Sunday, April 19, 2009
When I came back here (to besprent), I vowed to keep it light. But. The past couple of weeks have pushed me into a kind of searching mode that I wasn't really expecting. Maybe it is because we are smack in the middle of the 2 year commitment we made when we moved to the 'nati. Or maybe it is other things.
Here I am. And here I wish I wanted to be. I've made so little effort to make a life in this town. And now it has caught up with me. So I will try.
In an effort to appreciate the here and the now, I (I say I because I am trying to appreciate, but Brady and Edward were gracious enough to accompany me) went to one of my favorite places in the city- the Cincinnati Art Museum. And it truly was a healing balm on my ragged outlook.
We skipped the Surrealism show, but I'm pretty sure we will catch it before it leaves town. We vowed to visit more often. E was a champ and the collection never ceases to amaze.
Next week- the butterfly show at the Krohn Conservatory.

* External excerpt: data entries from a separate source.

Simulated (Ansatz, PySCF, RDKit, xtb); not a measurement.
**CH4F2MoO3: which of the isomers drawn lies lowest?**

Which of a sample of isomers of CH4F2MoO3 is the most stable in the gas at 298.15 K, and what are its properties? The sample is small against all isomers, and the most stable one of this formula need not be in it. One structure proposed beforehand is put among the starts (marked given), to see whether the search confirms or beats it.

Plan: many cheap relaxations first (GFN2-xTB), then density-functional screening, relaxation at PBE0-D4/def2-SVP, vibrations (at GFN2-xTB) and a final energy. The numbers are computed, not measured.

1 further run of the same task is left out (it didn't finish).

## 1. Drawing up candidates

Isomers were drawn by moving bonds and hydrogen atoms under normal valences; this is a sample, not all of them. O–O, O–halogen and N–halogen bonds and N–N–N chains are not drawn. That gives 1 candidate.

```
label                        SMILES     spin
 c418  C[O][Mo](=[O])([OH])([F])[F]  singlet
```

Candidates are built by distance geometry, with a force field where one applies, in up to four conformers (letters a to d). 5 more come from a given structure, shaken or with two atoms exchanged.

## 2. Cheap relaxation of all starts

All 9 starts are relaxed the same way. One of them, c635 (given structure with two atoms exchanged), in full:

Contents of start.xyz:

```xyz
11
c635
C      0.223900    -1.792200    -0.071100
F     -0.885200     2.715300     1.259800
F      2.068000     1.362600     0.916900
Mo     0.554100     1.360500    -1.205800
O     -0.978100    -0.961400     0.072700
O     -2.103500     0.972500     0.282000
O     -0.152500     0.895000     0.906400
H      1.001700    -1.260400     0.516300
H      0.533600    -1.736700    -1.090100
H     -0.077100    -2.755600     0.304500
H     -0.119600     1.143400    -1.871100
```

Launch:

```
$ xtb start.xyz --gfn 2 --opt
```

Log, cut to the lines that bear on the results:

And the weekend after that, the annual library book sale.
And then, the trip!!!
But, maybe a big part of the problem was so hard-hittingly stated in the blog of the teaching pastor at the church that we would attend if we would attend church:
It's made me realize that I have spent most of my adult life not committing to systems because I see the flaws in them. That generally doesn't really work for me. I end up alone and frustrated. When it comes to being more disciplined it probably starts with submission. Seems like you can't be a disciple until you submit.
And how those words resonate. So, if you pray, then please add me to your list. Thanks.